I'm not one to pre-order a product before I've seen it in person. But yesterday I took the unusual step of paying $55 for a new form of digital payment technology called Coin that I won't even get my hands on until the summer.
Unlike so many mainstays of the trendy digital payment revolution, Coin (onlycoin.com) doesn't require retailers to do anything. They needn't install a new point-of-sale system, one of those little smartphone scanners or make any investment of time or money at all.
Unfortunately, retailer adoption has been the impediment to digital wallet technology exploding. It's up to consumers alone to make the leap.
And unlike so many newfangled digital payment services and methods, Coin solves a real problem that I actually have: the annoyance of having to carry all those darn pieces of plastic in my wallet. Coin is a card that acts like all of your current credit cards in one, and it's the only one you need to carry around.

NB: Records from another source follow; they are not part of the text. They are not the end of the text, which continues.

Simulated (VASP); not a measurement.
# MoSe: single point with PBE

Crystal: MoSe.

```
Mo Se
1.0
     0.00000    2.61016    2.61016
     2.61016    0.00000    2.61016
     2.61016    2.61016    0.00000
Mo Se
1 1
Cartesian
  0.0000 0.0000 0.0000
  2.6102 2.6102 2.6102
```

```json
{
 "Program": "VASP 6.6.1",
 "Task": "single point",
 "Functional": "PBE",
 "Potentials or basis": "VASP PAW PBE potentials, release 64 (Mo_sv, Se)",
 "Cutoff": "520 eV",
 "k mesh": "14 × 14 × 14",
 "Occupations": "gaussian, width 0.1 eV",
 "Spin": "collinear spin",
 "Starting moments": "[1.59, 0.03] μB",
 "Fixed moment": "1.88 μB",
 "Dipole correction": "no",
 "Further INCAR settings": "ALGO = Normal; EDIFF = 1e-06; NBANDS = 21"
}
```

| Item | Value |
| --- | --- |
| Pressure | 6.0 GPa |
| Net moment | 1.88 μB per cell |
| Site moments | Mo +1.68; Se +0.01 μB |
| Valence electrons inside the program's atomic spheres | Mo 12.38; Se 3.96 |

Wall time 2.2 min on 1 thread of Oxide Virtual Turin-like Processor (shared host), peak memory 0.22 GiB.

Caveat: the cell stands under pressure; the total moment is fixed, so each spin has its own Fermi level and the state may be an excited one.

No more fumbling through your wallet for the Visa or MasterCard because a particular merchant doesn't take American Express. Simply press a tiny button on the Coin to select which card to use. It's like smart plastic. Setting it up involves swiping your credit cards through a reader that Coin sends you along with the card.
Even cooler: Coin has a little Bluetooth signal that links it to your phone. If you happen to leave it at the store, your phone will notify you that your Coin is out of range.
It was striking to see how the future of digital payment technology played out at the Consumer Electronics Show in Las Vegas this week — the idea apparently being to make this more complex, not less. The conference featured several digital payment startups pitching biometric point-of-sale scanners.
In other words, you'd scan a fingerprint or your iris to confirm your identity when using a credit card, supposedly making data theft less likely. But I'm not sure biometric scans solve the underlying problem: data is vulnerable, whether it's a fingerprint or a credit card number.
Coin doesn't solve the problem of identity theft either. But I'm holding out hope that it will make one small aspect of my life just a bit easier, which is precisely what technology is supposed to do.